It's the Development Agreement, not the General Project Plan, that sets the affordable housing requirements (and leaves much wiggle room)

In my article yesterday for City Limits, Ever-Shifting Pacific Park Plan Highlights Uncertainty of Big Development Schemes, I pointed to a document produced for the U.S. Immigration Fund (USIF), a lender to the project, packaging a loan from immigrant investors seeking green cards under the federal government's EB-5 program.

That document, part of an appraisal, suggested that three towers over the railyard would start in 2021 and 2022, with one of them, B6, containing 100% affordable units, thus getting the project closer to the 2,250 requirement by 2025.

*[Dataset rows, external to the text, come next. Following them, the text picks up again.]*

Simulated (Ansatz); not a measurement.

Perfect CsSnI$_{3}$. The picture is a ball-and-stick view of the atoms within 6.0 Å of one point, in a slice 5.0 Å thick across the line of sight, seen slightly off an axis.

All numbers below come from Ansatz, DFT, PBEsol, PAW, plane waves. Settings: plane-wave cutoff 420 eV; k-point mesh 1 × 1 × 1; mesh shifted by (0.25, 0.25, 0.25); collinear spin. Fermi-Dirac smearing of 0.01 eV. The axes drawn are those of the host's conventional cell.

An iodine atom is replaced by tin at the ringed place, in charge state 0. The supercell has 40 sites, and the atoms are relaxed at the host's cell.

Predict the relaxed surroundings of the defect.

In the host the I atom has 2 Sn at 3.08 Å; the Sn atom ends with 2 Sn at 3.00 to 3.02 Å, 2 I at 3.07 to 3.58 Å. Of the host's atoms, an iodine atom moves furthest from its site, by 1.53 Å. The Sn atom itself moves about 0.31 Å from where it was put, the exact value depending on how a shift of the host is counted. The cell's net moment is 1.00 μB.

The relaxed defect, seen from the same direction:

Developer Greenland Forest City Partners would neither confirm nor clarify the information in the document. 

I suggested that the lack of candor might be because the company’s previous “100 percent affordable” buildings have faced criticism, or because the document indicates that at least two, and possibly three, of the project’s remaining towers won’t be built by 2025, once said to mark full completion of all 6,430 apartments.

There might be another reason not to confirm it: as I wrote, projections to start by 2021 or 2022, given the development’s history, may be aspirational. We won't know for a few years.

After all, it would be understandable to try to show the immigrant investors--who presumably are worried about collateral to repay them--that the project is chugging along. 

What about the General Project Plan?

The developer instead offered a general statement: “Greenland Forest City Partners is fully committed to meeting our target of 2,250 units of affordable housing by 2025, and our development plan for the remaining affordable units will be in full compliance with the outlined General Project Plan."

I didn't have space to address that, but they're actually not in compliance, as far as I can tell, with the 2009 Modified General Project Plan approved by Empire State Development, which oversees and shepherds the project. Then again, that's not fatal.

While that document cites "2,250 rental units being affordable to low-, moderate-, and middle-income families," it also states, “All rental buildings would be mixed-income buildings with a combination of low-, moderate- and middle-income and market rate units integrated throughout.” 

As the recent history of Atlantic Yards/Pacific Park shows, that's not so: there have been two "100% affordable" buildings so far, and one more seems likely. (There were to be some "100% market" rental buildings, as described in the 2014 one map reproduced with my article, but changes in the 421-a tax break have upended that.)

Nor did the 2014 Modified General Project Plan Amendments say anything about affordability. 

Rather, a separate June 2014 letter from Empire State Development set a schedule for two "100% affordable" buildings, as well as the new 2025 deadline for all 2,250 affordable units. (Here's the ESD's page for the project.)

What about the Development Agreement?

But this isn't an attempt to play gotcha, since there's no penalty, as far as I know, for not complying with the letter of the General Project Plan. Rather, the key document is the Development Agreement, which does not require specific levels of affordability.
From the Development Agreement

Writing 6/7/17, I described a discussion at the Atlantic Yards Community Development Corporation, in which then-board member Barika Williams said she understood that the affordability levels of future units hadn't been set, but "we do have to hit a certain number of units at certain AMI [Area Median Income] levels."

"I don’t remember that in the Development Agreement," commented Marion Phillips III, an executive with Empire State Development, softly and a bit quizzically.

He was right--and that indicates huge wiggle room.

The document--screenshot above right--simply defines affordable units as those "subject to income and rent restrictions" as part of a city or state regulatory agreement, with rents set at no more than 160% of AMI or, if higher, the highest percentage of AMI used in city or state housing programs. Unmentioned was that a certain fraction must typically be low-income units for tax-code purposes. 

But that leaves room for a disproportionate amount of middle-income units rather than moderate-income ones.

"Each one of these units gets negotiated out with the agency that’s going to give us benefits," said Ashley Cotton, then an executive with Forest City New York. "Every single one is treated differently… depending on who the mayor is, who the agency is... They have their policy goals too."

That's another example of the wiggle room I described yesterday.